Friday, March 1, 2013

GOP elites contribute to the abolition of marriage

At a time when the nation literally hangs in economic limbo from massive debt and unemployment, and sequestration is upon us, the House of Bush, along with other recognized Republican elites, have come up with a plan: abandon the economy and federalize social issues. Say, weren't these the same guys telling us to drop the social issues?!

Yes, these folks seem as unconcerned with the economic state of the nation as Congress and the President. So while their initiatives to legalize illegals have slowed, they now find their spidey senses tingling towards the gay community. They'd rather turn to more identity politics and target a demographic they've got no prayer of harvesting enough votes from to make a difference for their unprincipled version of the Republican Party. As a result, they not only waste time pandering, but also chase away more of the conservative base that's fed up with their antics. Brilliant.

Running concurrently with another brief signed by Big Government corporate titans (go figure!), Jeffrey Lord reports on a group of GOP elites who "have run to the Supreme Court demanding the judiciary shut off debate on gay marriage."
The story has predictably been front page news at the New York Times and in the world of the liberal media, the Times leading with this:
More than two dozen Republicans — including a top adviser to Mitt Romney, the 2012 Republican presidential nominee, and a former congresswoman who made banning same-sex marriage her signature issue — have added their names to a legal brief urging the Supreme Court to declare that gay couples have a constitutional right to wed.

The brief comes as the White House is considering whether to weigh in on the same-sex marriage case; at this point, the Republicans who signed the document are taking a more expansive stance than President Obama, who favors same-sex marriage but has said he would leave it to the states, as opposed to making it a constitutional right.

The list of Republicans on the brief now tallies more 100, organizers say. It now includes Beth Myers, who ran Mr. Romney’s 2008 campaign and was a senior adviser to him in 2012, and Marilyn Musgrave, a retired Colorado congresswoman who was once rated the most conservative member of the House by the American Conservative Union.

Ms. Musgrave, who lost her bid for a fourth term in 2008, was an unsuccessful sponsor of a constitutional amendment to bar same-sex couples from marrying; she once warned that if gay couples were allowed to wed, “the next step is polygamy or group marriage.”

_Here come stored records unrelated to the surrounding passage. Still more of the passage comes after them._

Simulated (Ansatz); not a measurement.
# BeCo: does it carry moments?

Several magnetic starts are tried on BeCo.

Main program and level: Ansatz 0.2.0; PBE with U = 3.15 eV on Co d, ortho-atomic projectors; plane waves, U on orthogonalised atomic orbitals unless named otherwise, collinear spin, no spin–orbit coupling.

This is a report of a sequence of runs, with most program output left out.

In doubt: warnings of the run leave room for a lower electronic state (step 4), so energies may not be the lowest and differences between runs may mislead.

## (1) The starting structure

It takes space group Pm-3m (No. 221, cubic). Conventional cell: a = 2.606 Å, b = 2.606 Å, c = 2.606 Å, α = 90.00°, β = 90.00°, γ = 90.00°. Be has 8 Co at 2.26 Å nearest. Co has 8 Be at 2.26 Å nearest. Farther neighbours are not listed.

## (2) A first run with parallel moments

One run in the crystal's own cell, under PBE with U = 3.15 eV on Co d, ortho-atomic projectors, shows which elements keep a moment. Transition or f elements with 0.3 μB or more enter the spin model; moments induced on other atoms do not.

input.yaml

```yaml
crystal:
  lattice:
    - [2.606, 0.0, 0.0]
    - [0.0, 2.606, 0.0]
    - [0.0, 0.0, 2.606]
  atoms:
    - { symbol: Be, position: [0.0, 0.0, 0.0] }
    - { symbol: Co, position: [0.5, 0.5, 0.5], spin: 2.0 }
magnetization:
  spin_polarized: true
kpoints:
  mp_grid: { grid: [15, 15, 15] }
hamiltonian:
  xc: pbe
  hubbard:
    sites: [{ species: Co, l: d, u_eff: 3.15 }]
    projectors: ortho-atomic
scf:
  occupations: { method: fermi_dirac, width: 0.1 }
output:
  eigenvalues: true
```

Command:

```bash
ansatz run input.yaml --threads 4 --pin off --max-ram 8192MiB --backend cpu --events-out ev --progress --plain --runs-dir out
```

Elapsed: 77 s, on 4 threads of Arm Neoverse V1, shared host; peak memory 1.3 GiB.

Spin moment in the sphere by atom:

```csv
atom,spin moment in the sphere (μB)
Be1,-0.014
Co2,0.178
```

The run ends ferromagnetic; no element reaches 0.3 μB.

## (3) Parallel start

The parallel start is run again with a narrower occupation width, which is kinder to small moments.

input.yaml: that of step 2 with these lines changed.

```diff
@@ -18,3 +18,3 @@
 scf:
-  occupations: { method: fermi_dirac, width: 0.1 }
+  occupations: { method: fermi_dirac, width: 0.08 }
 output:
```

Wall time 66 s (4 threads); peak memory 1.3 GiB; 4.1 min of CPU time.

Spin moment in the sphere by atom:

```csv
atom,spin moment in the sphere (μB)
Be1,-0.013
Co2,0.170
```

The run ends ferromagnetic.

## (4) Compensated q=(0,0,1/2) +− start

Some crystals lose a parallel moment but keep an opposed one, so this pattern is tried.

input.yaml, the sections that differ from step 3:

The brief, organized by Ken Mehlman, a former chairman of the Republican National Committee who is gay, will be filed on Thursday as a friend-of-the-court, or amicus, brief to a lawsuit that seeks to overturn Proposition 8, a California ballot initiative that bars same-sex marriage, and all similar bans.
Some of the signatories’ names are published here at the Blaze. The group — including names such as Ted Olson (the Bush 43 Solicitor General), Meg Whitman (the last GOP nominee for Governor of California), Representatives Ileana Ros-Lehtinen of Florida and Richard Hanna of New York, ex-Bush-appointed RNC chairman (and 2004 Bush campaign manager) Ken Mehlman, Bush national security adviser Stephen J. Hadley, Bush commerce secretary Carlos Guitierrez, Bush deputy attorney general James B. Comey and Reagan budget director David Stockman — has decided to force gay marriage on the American people without their consent.

Effectively making of this case a gay Roe v. Wade.
That's exactly what these RINOs are up to...except rather misleadingly.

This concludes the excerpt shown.